The Eleventh Circuit explained when the reversal of summary judgment in district court is not appealable to the court of appeals.
The defendant won a motion for summary judgment in bankruptcy court, dismissing an adversary proceeding brought by a bankruptcy trustee. The trustee appealed and won when the district judge set aside the grant of summary judgment upon determining there were disputed issues of fact requiring trial.
When the defendant appealed to the Eleventh Circuit, the court of appeals dismissed the appeal for lack of appellate jurisdiction under 28 U.S.C. § 158(d). The per curiam opinion on June 28 said the district court’s order was not “even a marginally final order.”
The bankruptcy court’s order granting summary judgment and dismissing the complaint was final and appealable. Under traditional notions of finality, the district court’s order was not final, the circuit court ruled, because “the district court directed the bankruptcy court to conduct a substantial amount of judicial proceedings on remand.”
Moreover, the order in district court was not final because the “adversary proceeding has not yet ended on the merits and none of the substantive rights of the parties have yet been conclusively determined.”
The appeals court distinguished some of its own decisions where the reversal of a grant of summary judgment had yielded a final, appealable order. The orders in those cases were final because the district court had resolved all issues and there was nothing remaining for the bankruptcy court to do except declare the parties’ rights or determine who was entitled to interpleaded funds.

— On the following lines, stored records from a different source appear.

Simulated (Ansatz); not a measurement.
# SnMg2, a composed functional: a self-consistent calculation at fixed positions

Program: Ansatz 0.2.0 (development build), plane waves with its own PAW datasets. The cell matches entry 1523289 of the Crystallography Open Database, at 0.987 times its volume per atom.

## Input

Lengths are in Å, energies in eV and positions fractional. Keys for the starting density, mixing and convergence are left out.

Even under the “flexible bankruptcy standard of finality,” the order was not appealable, the circuit said, because the district court “did not resolve any claims against any parties, or even effectively resolved [sic] any claims as a practical matter, because it determined that genuine issues of material fact exist that need to be resolved at trial.”
The circuit court ended the opinion by expressing no view on the defendant’s pending motion in district court for certification of an interlocutory appeal.